That’s the title of the Alexander McQueen exhibition to be held at the Metropolitan Museum of Art, New York City.
The exhibition opens tomorrow the 4th of May until July 31st.
According to the museum’s blog:
The exhibition, organized by The Costume Institute, will celebrate the late Alexander McQueen’s extraordinary contributions to fashion. From his Central Saint Martins postgraduate collection of 1992 to his final runway presentation, which took place after his death in February 2010.
Mr. McQueen challenged and expanded the understanding of fashion beyond utility to a conceptual expression of culture, politics, and identity. His iconic designs constitute the work of an artist whose medium of expression was fashion.
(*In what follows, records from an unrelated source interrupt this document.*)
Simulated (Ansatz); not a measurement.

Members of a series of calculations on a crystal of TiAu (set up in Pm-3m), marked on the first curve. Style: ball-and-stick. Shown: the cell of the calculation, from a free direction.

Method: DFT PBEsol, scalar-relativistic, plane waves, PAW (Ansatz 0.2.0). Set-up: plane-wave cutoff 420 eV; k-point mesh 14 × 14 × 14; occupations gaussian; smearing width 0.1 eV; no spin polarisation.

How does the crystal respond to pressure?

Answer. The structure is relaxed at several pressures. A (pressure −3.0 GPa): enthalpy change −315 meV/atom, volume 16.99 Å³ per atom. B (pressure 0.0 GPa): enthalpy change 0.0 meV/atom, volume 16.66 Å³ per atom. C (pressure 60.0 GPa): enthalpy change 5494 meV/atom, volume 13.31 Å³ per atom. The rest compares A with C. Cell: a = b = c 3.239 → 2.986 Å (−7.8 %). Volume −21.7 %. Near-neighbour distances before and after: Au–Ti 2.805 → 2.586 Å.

The exhibition will feature approximately one hundred ensembles and seventy accessories from Mr. McQueen’s prolific nineteen-year career. Drawn primarily from the Alexander McQueen Archive in London, with some pieces from the Givenchy Archive in Paris as well as private collections, signature designs including the “bumster” trouser, the kimono jacket, and the three-point “origami” frock coat will be on view. McQueen’s fashions often referenced the exaggerated silhouettes of the 1860s, 1880s, 1890s, and 1950s, but his technical ingenuity always imbued his designs with an innovative sensibility that kept him at the vanguard.
The exhibition is organized by Andrew Bolton, curator, with the support of Harold Koda, curator in charge, both of The Costume Institute. Sam Gainsbury and Joseph Bennett, the production designers for Alexander McQueen’s fashion shows, will serve as the exhibition’s creative director and production designer, respectively. All head treatments and masks will be designed by Guido.
The Romantic Mind
McQueen doggedly promoted freedom of thought and expression and championed the authority of the imagination. In so doing, he was an exemplar of the Romantic individual, the hero-artist who staunchly follows the dictates of his inspiration.
“What I am trying to bring to fashion is a sort of originality,” he said. McQueen expressed this originality most fundamentally through his methods of cutting and construction, which were both innovative and revolutionary.
This technical ingenuity was apparent as early as his graduation collection from the Fashion Design MA course at Central Saint Martins College of Art and Design in London. Entitled Jack the Ripper Stalks His Victims (1992), it introduced such iconic designs as the three-point “origami” frockcoat. In his first collection after graduating, entitled Taxi Driver (autumn/winter 1993–94), McQueen launched his “bumsters,” pants that sat so low on the hips that they revealed the buttocks. Indeed, McQueen was such a confident designer that his forms and silhouettes, such as the “bumster,” were established from his earliest collections and remained relatively consistent throughout his career. Referring to his early training on Savile Row in London, he said, “Everything I do is based on tailoring.” McQueen’s approach to fashion, however, combined the precision and traditions of tailoring and patternmaking with the spontaneity and improvisations of draping and dressmaking—an approach that became more refined after his tenure as creative director of Givenchy in Paris from 1996 to 2001. It is this approach, at once rigorous and impulsive, disciplined and unconstrained, that underlies McQueen’s singularity and inimitability.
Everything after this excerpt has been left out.